American politics is suffering from fragmentation, as political partisans abandon shared national rituals in favor of gathering with like-minded crowds. The opposition party used to sit respectfully through the president’s address, offering its rebuttal only after it concluded. But now, even the Super Bowl halftime show inspires counterprogramming; this year, the conservative youth organization Turning Point USA put on its own event to protest Bad Bunny’s performance. At the same time, American politics is coarsening. Some progressives, observing Trump’s skill at dominating the attention economy, have concluded that the only way to beat him is to win the race to the bottom. The State of the Swamp, in a single evening, put both of these impulses on display.
In addition to the couple dozen inflatable frog costumes—a group called the Portland Frog Brigade made the costumes popular last year during anti-ICE protests—the crowd featured people in green attire and green hats with bulbous eyes glued onto either side. As a series of speakers gave remarks—several laced their speeches with profanity and references to Trump’s presence in the Epstein files—a video montage, which included images of Jesse Jackson, Malcolm X, Colin Kaepernick, and Muhammad Ali, played in the background. At one point, a woman pretending to be the White House press secretary held a mock press conference while sporting Fake News buttons and what appeared to be a fake baby bump. (Karoline Leavitt, the real White House press secretary, is pregnant.)
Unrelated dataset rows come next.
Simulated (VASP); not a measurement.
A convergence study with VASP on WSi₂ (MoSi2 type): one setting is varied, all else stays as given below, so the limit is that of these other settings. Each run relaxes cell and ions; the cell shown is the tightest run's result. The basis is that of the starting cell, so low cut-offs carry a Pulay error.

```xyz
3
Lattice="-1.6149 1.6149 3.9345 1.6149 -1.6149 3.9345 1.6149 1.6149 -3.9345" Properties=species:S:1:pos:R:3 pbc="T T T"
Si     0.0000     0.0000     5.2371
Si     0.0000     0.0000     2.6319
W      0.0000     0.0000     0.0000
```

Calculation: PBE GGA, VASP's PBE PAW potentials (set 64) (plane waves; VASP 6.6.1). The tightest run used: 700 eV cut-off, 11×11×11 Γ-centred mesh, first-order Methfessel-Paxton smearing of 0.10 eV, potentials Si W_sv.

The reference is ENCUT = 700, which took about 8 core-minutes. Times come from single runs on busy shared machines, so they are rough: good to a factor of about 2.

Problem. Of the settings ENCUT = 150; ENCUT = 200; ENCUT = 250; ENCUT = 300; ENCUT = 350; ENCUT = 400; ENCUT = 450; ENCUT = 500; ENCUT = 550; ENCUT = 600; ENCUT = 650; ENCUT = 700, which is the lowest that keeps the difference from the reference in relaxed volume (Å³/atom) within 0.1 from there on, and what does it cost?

The crude and confrontational approach was a central part of the message and has become a dominant aspect of the broader anti-Trump effort during his second term. Representative LaMonica McIver, who was charged by Trump’s Justice Department last year with allegedly assaulting federal law-enforcement officers outside an immigration detention facility, told me that attending the event felt more appropriate than sitting silently in the chamber during the president’s speech. “We can’t operate like this is the norm, because everything that this president is doing is not normal,” said McIver, who has called the ongoing case against her a baseless political persecution. “We’re not in normal times, and we shouldn’t lead and operate like that.”
[Read: Trump’s suddenly high-stakes State of the Union]
In addition to the State of the Swamp jamboree, there was a rally on the National Mall, dubbed “The People’s State of the Union,” and at least three rebuttals to the speech from elected Democrats. The night of resistance was not without its challenges. While the liberal podcaster Wajahat Ali was wrapping up a panel discussion with former Senator Jon Tester of Montana, the former federal prosecutor Glenn Kirschner, and the political commentator Tara Setmayer, he attempted to lead the crowd in a chant that married defiance and patriotism.
“On the count of three, we’re going to yell ‘Defy’ and then we’re going to yell ‘Love,’ because I don’t want to just be angry,” he said. Perhaps realizing that the successive chants would come out as “Defy Love” (not the most harmonious note to end on), he changed the second chant to “Love America.” After the crowd tried out that version, Setmayer stepped in to offer an option more pleasing to the ear: “How about ‘We defy because we love America’?” she said. Ali responded that he appreciated the “editing in real time,” and the crowd eagerly embraced the motto.
Or at least most of it did. At the end of the event, De Niro told the crowd that “in the current climate, expressing love, declaring love for our country, is like an abused spouse professing love for their abuser.” He repeatedly asked the attendees if they could love a country that had adopted so many of Trump’s policies. “No!” the audience yelled back as De Niro listed many of what he believed to be the president’s transgressions. (They included Americans being killed in the streets by masked agents, tax cuts for billionaires, and health care denied to people who can’t afford it.) Backstage, I asked De Niro, 82, why he’d shown up. “I don’t want to be part of this,” he said. “But I don’t see any other way. I can’t sit by and watch what’s happening in this country. I have to say something.”
The same urge also motivated many of the attendees, who sought an alternative to rage-watching Trump’s speech from their couch. Tickets for the event, which organizers said sold out, started at $99. Those with VIP tickets, starting at $1,000, received a full frog suit and had access to a VIP meet and greet where they had the chance to mingle with Resistance figures who are staples of cable news and social media. Walking the halls offered a throwback to the heady days of Trump’s first term; I saw characters such as the former Rudy Giuliani associate Lev Parnas, the former Playboy White House reporter Brian Karem, and the high-profile lawyer Abbe Lowell, who’d represented Jared Kushner and Ivanka Trump during Special Counsel Robert Mueller’s probe. Conway, who is running for Congress in New York, appeared by video pledging to “impeach” Trump. Several people wore Deport Melania hats. There was a “reading room” with two laptops set up beside signs saying Browse Jeffrey Epstein’s Emails. Each seat in the main hall had a pocket-size Constitution, a mini U.S. flag, and some kind of frog-related paraphernalia to make it easier for attendees to get into the act. Merch included State of the Swamp T-shirts for $34.99. Taylor, the host, said that the proceeds from the event would go toward “pro-democracy efforts” such as peaceful protests and legal-defense funds.
Chicago Mayor Brandon Johnson told me that it was important for Democrats to “use every single tool that’s available” to push back against Trump, a man he called a “tyrant.” When De Niro learned that Trump intended to speak for close to two hours last night, his response summed up attendees’ sentiment toward both the president and State of the Swamp itself. “It’s crazy. It’s crazy,” he told me. “It’s fucking lunacy.”